Gay Rights Org Delivers 150,000-Signature Petition to LDS Church

On Tuesday in Salt Lake City, Human Rights Campaign President Joe Solomonese delivered a 150,000-signature petition denouncing Elder Boyd K. Packer’s controversial October 2 General Conference declaring that homosexuality was “impure and unnatural” and may be overcome.

At a press conference, Solomonese, who was accompanied by representatives of the American Psychological Association, Affirmation: Gay and Lesbian Mormons, Equality Utah, and the Utah Pride Center, called Packer’s claims “factually and scientifically inaccurate statements that put lives in danger.”

In response to the petition, Church spokesman Michael Otterson issued the following statement, which I’ll reprint in full:

My name is Michael Otterson. I am here representing the leadership of The Church of Jesus Christ of Latter-day Saints to address the matter of the petition presented today by the Human Rights Campaign.

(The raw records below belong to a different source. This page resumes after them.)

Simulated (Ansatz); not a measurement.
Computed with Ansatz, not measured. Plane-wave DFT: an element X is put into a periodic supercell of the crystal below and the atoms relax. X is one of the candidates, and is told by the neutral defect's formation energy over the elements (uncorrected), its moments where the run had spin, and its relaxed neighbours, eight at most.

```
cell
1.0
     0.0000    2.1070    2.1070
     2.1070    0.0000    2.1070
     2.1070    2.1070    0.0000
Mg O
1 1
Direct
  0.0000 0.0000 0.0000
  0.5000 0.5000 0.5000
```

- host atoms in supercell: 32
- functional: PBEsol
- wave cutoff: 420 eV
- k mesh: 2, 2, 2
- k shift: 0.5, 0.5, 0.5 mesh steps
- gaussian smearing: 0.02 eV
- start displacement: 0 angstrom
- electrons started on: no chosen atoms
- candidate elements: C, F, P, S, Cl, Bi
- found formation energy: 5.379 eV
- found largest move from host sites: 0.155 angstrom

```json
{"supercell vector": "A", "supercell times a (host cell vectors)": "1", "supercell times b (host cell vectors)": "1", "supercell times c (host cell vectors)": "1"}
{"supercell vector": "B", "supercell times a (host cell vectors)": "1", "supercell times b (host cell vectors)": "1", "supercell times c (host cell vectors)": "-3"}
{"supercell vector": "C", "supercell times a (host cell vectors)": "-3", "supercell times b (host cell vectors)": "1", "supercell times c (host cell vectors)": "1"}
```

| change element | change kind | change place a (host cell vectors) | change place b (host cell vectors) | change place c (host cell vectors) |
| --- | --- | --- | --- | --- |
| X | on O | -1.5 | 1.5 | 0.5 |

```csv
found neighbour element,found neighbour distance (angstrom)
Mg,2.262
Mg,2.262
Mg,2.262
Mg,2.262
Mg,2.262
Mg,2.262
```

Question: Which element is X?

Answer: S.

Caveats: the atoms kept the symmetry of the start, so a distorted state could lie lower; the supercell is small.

While we disagree with the Human Rights Campaign on many fundamentals, we also share some common ground. This past week we have all witnessed tragic deaths across the country as a result of bullying or intimidation of gay young men. We join our voice with others in unreserved condemnation of acts of cruelty or attempts to belittle or mock any group or individual that is different – whether those differences arise from race, religion, mental challenges, social status, sexual orientation or for any other reason.  Such actions simply have no place in our society.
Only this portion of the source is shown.